ALL, Maurizio Cattelan’s atrium-filling exhibit at the Guggenheim, is at once extraordinarily simple and remarkably complex. It manages, at every turn down the ramp, to be entirely new in spite of being able to view the entire construction at once. One can see everything and nothing, and the composition is both utterly finite and seemingly infinite.
This is, of course, precisely the same premise as Wright’s Guggenheim. It is a discrete object, perhaps the most object-like building in New York (a city of non-objects) and an idea suggesting its own infinite extension.
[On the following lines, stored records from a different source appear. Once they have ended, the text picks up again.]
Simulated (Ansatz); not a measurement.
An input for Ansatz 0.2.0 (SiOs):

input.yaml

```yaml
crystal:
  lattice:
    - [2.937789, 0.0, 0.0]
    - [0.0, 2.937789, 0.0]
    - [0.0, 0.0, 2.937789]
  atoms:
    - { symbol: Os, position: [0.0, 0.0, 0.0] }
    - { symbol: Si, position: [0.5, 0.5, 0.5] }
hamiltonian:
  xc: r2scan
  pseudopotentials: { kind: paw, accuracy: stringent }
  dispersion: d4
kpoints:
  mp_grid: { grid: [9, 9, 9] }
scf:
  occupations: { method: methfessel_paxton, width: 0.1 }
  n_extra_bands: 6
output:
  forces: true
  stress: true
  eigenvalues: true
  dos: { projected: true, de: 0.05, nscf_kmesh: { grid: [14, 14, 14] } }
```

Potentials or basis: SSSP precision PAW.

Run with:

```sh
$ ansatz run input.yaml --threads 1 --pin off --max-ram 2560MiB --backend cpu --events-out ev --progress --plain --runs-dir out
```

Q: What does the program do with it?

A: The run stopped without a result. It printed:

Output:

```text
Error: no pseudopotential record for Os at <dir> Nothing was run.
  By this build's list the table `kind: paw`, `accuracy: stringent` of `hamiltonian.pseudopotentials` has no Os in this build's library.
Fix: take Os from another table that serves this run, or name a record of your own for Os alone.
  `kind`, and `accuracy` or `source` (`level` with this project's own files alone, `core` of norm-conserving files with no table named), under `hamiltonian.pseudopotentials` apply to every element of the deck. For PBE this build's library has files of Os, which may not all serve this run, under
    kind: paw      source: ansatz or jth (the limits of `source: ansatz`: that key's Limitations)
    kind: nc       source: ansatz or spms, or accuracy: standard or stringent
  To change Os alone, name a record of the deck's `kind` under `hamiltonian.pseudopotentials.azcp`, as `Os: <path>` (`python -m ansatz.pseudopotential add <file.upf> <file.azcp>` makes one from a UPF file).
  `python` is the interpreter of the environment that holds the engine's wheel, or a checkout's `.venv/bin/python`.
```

ALL manages this clever trick by completely confounding the prescribed diagram of the museum; art goes around the outside, the glory of the central space is what makes the building into art. Cattelan inverts this idea and makes the center space the gallery and the ramp mere circulation. He occupies the space that Wright intended as his own and owns the museum as few other artists have.
Tino Sehgal attempted to subvert the same edifice when he emptied it of all physical art in favor of a circular experience on the ramp. His experience was bounded by the youngest and the oldest participants in his child to senior story telling sequence. As life expectancy increases Sehgal’s installation allowed for the infinite, in an upward spiral to the heavens, but left it to the building’s formal ‘parti’ to suggest infinite extension.
The installations that most pervert the museum, at the same time, bolster the museum’s sense of possibility. While there has long been a ‘he said/she said’ debate about whether the Guggenheim is a great or a horrible place to view art, it has taken an artist to explain just how transcendent Wright’s spiral really is.